But the actions one Chicago woman took when she saw something suspicious not only kept her from being victimized again, but likely helped others, too.

CBS 2's Dana Kozlov reports.

"I had walked up to the ATM and just jiggled the piece," Jill Koenig explains.

It's a typical security check for her, months after her credit card number was stolen. Usually, nothing happens when she checks the ATM. But this time, "it came right off, and I looked at the inside of it and could see the mechanism."

The mechanism was a "skimmer," a device that reads and steals credit and debit card information. Koenig found it last week, on a stand-alone ATM inside a Greek Town Walgreens.

She took pictures and told management.

"I was really in shock because I knew what I'd discovered," she says.

She also contacted the ATM's bank on Facebook and posted her discovery.

"It just spread kind of like wildfire. People didn't realize that these things are out there," Koenig says.

Fraud expert William Kresse says skimmer scams have shot up more than 500 percent since 2014. One theory is thieves are scrambling to benefit before all card strips are replaced by chips.
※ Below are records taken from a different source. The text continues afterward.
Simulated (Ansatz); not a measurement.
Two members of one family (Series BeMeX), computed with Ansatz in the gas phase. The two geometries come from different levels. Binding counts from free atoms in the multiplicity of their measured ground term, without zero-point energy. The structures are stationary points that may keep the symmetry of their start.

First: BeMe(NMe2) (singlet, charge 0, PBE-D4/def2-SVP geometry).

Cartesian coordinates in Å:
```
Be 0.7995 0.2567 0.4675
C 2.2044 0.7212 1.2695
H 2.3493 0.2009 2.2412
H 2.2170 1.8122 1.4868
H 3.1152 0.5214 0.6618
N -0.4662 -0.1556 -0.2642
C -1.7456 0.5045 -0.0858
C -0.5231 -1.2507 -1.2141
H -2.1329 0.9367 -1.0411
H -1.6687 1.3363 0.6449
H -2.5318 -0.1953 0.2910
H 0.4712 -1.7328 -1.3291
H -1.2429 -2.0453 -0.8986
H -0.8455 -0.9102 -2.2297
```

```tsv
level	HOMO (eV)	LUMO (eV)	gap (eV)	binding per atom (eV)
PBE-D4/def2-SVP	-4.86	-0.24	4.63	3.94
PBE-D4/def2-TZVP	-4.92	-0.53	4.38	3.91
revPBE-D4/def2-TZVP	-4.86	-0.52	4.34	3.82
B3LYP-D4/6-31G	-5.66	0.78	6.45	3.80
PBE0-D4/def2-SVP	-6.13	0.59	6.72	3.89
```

"Once all ATMs use only the embedded chip, the ability to steal the account information off the mag stripe is useless," he says.

Until then?

"Be more on the paranoid side and don't worry about poking at the machine."

Experts say if any part comes loose, don't use the machine and report it.

Kresse also says it's best to avoid stand-alone ATMs. A Walgreens spokesperson tells us they take customers' privacy seriously and are cooperating with law enforcement.